[robomartin]

Random thoughts.

I have a feeling that very few hardware projects have a bunch of people working on the same schematic. I have personally never experienced that in the context of a team project. What might happens is that each engineer works on a board and the interface between boards is defined by the team. I have done systems with 15 to 20 PCB's interconnected through custom backplanes this way.

Modern EDA tools have ways to save portions of schematics to a library of reusable designs. This could be one vector for collaboration if, for example, you have someone who is an expert in SMPS (Switch Mode Power Supply) design doing all your power supply designs. There is no need for this person to actively modify an ongoing design, all you need is a verified and tested schematic unit you can just plop down and move on.

I think a key difference in hardware is that you cannot constantly be engaged in modifying the schematic. These are things that become real physical instantiations at a given point in time. And so, the concept of using software tools isn't necessarily applicable. You most definitely do not want someone changing a schematic after it has been released to production.

Then you have to step back and look at things at a system level. The schematic is the least important part of the process. Imagine something like an industrial CNC machine, the real deal, a $100K machine that has to work 24/7 and not kill anyone. This machine likely has dozens of PCB's, wiring diagrams, mechanical components that need to be machined, injection molded, made from sheet metal, hoses, valves, sensors, etc.

The schematic, is the least of the problems we come across when designing such systems. It simply isn't a pain point. And there is very little need to iterate like we might in the software domain. In fact, that could be very dangerous, because, at a minimum, you can't just recompile your way out of a mistake.

Sorry if I sound negative about this. That isn't my intent. This is just my opinion based on decades of doing electronics at every level. I have, BTW, used software to generate netlists for very specific designs. In one case it was an array of hundreds of sensors (the same sensor) on a PCB. I just wrote a Python program to generate the netlist. That's a very specific case where a schematic doesn't offer a great deal of value. In this case a simple PDF documenting the board interface and how the sensors were connected (a matrix) was enough.

[vrinsd]

I agree with every comment robomartin has posted on this thread.

I'll add: I HAVE worked on schematic designs with 10-20 people working on an overall schematic design at the same time. Usually one or more engineers own some sub-section of the design ; i.e. for a mobile device, one or a few people own the "power" part of the schematic, the camera team owns the camera portion(s) of the schematic, etc.
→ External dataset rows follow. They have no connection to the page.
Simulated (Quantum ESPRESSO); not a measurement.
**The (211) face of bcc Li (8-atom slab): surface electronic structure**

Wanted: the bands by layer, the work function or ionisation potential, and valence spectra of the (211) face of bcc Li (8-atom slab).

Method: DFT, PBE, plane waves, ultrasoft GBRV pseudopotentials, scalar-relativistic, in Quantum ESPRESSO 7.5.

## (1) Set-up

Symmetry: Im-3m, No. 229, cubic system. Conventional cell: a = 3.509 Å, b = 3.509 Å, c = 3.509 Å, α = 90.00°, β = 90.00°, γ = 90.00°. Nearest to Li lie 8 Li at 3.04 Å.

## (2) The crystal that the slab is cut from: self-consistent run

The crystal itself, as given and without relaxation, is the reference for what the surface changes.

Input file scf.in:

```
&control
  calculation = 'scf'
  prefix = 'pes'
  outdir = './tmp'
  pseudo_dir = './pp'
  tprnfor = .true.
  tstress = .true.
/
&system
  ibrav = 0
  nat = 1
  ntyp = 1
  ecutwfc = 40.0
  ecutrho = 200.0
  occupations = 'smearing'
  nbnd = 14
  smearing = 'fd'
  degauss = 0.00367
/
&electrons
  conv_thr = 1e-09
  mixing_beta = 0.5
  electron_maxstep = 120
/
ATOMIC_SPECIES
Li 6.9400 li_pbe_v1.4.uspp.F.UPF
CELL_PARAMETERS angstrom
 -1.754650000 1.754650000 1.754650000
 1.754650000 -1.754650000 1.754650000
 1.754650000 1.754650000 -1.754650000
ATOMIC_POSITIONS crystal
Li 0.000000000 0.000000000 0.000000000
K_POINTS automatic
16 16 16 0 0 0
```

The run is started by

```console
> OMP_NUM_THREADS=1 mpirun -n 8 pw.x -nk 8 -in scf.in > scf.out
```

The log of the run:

Mentor (DxDesigner / Design Capture) and Cadence (Concept) support this flow, but with the oddly more popular but OrCad this can be a nightmare.

[mawildoer]

We hear you! We're most certainly planning on eating up the system's chain to describe, version control and validate up the system's chain.

As one example in an earlier (and likely future) permutation of atopile we could compile harnesses (using the fantastic https://github.com/wireviz/WireViz) by linking two interfaces on connectors.

Long future, if you can integrate mechanically too, you can at least check if not generate the harnesses lengths, bend radii, drip looks etc... for that same harness.

Somewhat like software, you can only tractably do that at scale if the units work and work reliably. Unit tests are the basis of software validation and we expect hardware validation as well. We're starting low-level we know, but with a concepts we know (from the insane scale of big software projects) can work on enormous projects too.

[robomartin]

Many of the things you mention are not really done in hardware.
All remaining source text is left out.